The reality is those who make the appeals rely on the unselfishness of others as they selfishly feather their own nests. Cuts for all - with the biggest being tax cuts for companies, their top executives, and their owners.

For this post we focus on corporation tax cuts, and refer to some interesting graphs from the 2013 Budget Document:

a) Tax cuts announced in the Budget mean Britain will have the lowest corporation tax in the G7 and the G20. We now match those exemplary friends of business Saudi Arabia and Russia. Turkey, South Korea, Indonesia and China are also between us and the next G7 nation in terms of low corporation tax rates.

b) In terms of 'tax competitiveness', the loser by a long chalk is the USA. On the other hand, the UK in 2012 leaped down to the same depths as those paragons of tax probity Luxembourg and Switzerland.

The KPMG report states:

"This jump in the UK’s tax competitiveness is very encouraging. In KPMG’s view there are a number of factors. It is partly as a result of the reducing corporate tax rate. Respondents said this is the number one factor they look for. But reforms to the way in which foreign profits are taxed are also very important."

So let's take a glance at the way foreign profits are taxed: 
HMRC's own assessment of the changes is 

"The measure will remove some specific opportunities for corporation tax avoidance."

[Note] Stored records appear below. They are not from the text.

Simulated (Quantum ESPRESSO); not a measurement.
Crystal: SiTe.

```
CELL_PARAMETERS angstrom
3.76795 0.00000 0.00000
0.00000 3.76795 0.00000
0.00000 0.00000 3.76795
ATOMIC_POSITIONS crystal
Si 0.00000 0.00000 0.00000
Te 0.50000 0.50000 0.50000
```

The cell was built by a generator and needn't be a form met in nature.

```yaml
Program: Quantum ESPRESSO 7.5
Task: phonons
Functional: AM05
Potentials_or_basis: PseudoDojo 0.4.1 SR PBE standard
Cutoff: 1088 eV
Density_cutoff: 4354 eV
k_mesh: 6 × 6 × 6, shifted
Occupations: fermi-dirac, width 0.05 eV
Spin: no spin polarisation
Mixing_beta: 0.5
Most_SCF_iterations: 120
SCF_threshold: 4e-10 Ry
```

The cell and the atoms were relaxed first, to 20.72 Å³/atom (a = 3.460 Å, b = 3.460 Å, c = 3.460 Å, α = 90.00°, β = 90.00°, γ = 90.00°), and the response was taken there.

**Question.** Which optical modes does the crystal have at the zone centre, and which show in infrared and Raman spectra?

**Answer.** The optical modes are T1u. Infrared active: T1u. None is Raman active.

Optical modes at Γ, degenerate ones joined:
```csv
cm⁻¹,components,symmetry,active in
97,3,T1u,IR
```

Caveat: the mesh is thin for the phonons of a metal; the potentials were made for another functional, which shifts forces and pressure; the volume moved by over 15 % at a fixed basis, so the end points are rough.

The accountancy firms beg to differ:

Grant Thornton

"Any company with overseas operations may now be able to pay lower rates of tax."

Baker Tilly

"Despite the Government’s best intentions to simplify the UK CFC [Controlled Foreign Companies] regime, there is now a myriad of exemptions from the new CFC rules"

So, how does economic growth compare between the scantily taxed UK and the USA where 'tax competiveness' has been thrown to the dogs? Is the US suffering? Actually we find the US outstripping the European economies. With Britain losing the wooden spoon for wretchedness only to Italy.
Of course, if the grotesque enrichment of the few actually did make us all richer perhaps that would be ok. So has the determined selfishness of the 1% of our fellow Brits made us all wealthier than ordinary citizens of other comparable nations? To know for sure take a look at our average (median) incomes, taken from the OECD's stats. 

OECD Statistics,
For all the bluster of our leaders in politics and industry, claiming to have put the 'Great' back into Britain, we are actually poor relative to our peers.

It was Winston Churchill who advised never to waste a good crisis. You would expect Cameron and Osborne to be students of Churchill, so it is no surprise they are using the banking crisis as cover to roll back the share of the nation's wealth going to the 90%. 

We too should not forget Churchill's advice in regard to our youthful prime minister and chancellor:

Show me a young Conservative and I'll show you someone with no heart "


  1. After a promising start to his ministerial career, Iain Duncan Smith continues to get more ludicrous.

    In an interview with the Telegraph newspaper, Duncan-Smith asks better off pensioners to hand back benefits they are entitled to.

    Whatever next? George Osborne asking wealthy individuals and companies not to use legal loopholes to avoid tax because they have plenty of money?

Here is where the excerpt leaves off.